What do dairy cows have to do with solar systems? How does this go together with mathematics and what role does artificial intelligence (AI) play in this context? Answers to these and other questions were provided during a stop on the aconium GmbH Future Journey at a “SmartFarm” in Grasberg in the district of Osterholz. There we visited Prof. Dr. Christof Büskens from the Center for Technomathematics at the University of Bremen, who not only explained the technical background to the project, but also outlined the opportunities that come with thinking through concepts and ideas in an interdisciplinary and holistic way, as well as designing them.

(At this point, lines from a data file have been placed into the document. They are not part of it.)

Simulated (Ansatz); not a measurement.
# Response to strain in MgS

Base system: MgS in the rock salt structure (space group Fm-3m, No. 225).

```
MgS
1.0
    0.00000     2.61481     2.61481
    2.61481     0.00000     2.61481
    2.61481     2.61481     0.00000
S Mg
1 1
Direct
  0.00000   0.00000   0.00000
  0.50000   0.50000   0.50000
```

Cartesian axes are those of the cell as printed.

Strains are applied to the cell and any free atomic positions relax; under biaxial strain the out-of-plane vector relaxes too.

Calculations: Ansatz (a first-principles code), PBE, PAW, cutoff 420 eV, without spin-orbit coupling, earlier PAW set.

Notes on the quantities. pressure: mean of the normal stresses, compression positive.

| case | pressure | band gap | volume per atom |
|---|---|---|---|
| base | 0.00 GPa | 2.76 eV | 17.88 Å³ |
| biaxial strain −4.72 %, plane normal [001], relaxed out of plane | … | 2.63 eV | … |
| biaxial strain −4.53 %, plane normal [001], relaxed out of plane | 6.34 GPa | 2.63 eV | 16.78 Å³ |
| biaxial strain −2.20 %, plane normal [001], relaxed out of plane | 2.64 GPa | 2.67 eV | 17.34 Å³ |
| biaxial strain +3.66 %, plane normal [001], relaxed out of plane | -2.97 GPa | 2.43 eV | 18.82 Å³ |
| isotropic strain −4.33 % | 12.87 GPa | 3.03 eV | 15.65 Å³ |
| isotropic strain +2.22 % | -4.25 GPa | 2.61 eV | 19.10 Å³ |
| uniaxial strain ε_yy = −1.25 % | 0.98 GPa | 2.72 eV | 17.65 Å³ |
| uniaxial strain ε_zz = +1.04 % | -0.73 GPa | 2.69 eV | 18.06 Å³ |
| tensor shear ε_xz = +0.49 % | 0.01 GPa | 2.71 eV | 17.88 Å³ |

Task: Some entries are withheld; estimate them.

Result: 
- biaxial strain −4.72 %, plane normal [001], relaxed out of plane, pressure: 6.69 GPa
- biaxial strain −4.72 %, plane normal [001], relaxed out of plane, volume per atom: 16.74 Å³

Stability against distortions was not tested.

Not only do small and medium-sized farms make up a large proportion of the total number of agricultural enterprises in Germany, but they also consume a great deal of electricity and energy during production. In the SmartFarm project launched in 2016, a methodology was therefore developed that allows renewable energies (solar and wind power) to be used profitably for such farms. At the Grasberg SmartFarm, data on the farm’s energy consumption was therefore automatically recorded in a real laboratory using a minimal sensor measurement system. Based on this, highly accurate forecasting models were developed that can predict the production of renewable energy supply systems and the energy consumption of small and medium-sized farms. Based on these calculations, the next step was to determine the best possible design for the energy consumption of agricultural operations using artificial intelligence (AI).
In the current follow-up project, the knowledge gained from the SmartFarm is now to be placed on a broader data basis. In SmartFarm2, the researchers want to identify further potential for optimising energy consumption and put this into practice using 101 real-life demonstrators (dairy farms, pig farms, greenhouses, etc.) as examples. To this end, the farms will be equipped with easy-to-use sensor technology in order to record the high-resolution, time-of-day-dependent consumer and producer data that is not yet available. Based on this data, AI methods and mathematical optimisation algorithms can be used to demonstrate the economic potential of self-consumption optimisation and a highly automated energy management system (EMS) can be developed.
Local agriculture has enormous potential to generate its own energy from renewable sources. However, these can only be stored to a limited extent. And this is where the dairy cow meets the solar system and both meet artificial intelligence. With the help of mathematics, manageable sensor technology and evaluation via AI, energy consumption can be determined in high resolution, not only depending on the time of day. Taking into account all the data collected, an optimal recommendation can now be made as to when the most electricity is produced, when the most electricity should be used and when electricity should be used in the form of batteries, but also thermal energy – such as a cooling system that cools more sustainably or a heat pump that heats more. For example, the idea of using milk to store energy came up. Instead of cooling the milk in the tanks at night using conventionally generated power sources, the milk is instead cooled down more during the day using the more than sufficient solar energy available, so that the milk stored in the tanks is slowly reheated to the optimum temperature overnight. This not only saves energy costs for the farm, but also minimises the use of fossil fuels in the long term. The overriding aim of all measures is to control the farm’s own electricity consumption and storage in such a way that as much self-produced electricity as possible is used in order to have to purchase as little electricity as possible, with the positive side effect of also relieving the burden on the regional electricity grid. An economic and ecological added value for the farm, but also for society.
One of the decisive factors for the successful implementation of the SmartFarm was above all the interdisciplinary cooperation between the university employees on the one hand and the farmers on the other, emphasised Professor Büskens in an on-site discussion with the employees of aconium GmbH. In particular, the different perspectives on things and the different approaches to tackling the challenges arising in the project have resulted in completely new ideas and strategies. Without the joint exchange between agriculture and mathematical science, some connections would not have been obvious, as both sides only ever have one perspective in mind. Only by combining the various strategies and empirical values from theory and practice was it possible to reveal the central added value of the SmartFarm and present the overall picture.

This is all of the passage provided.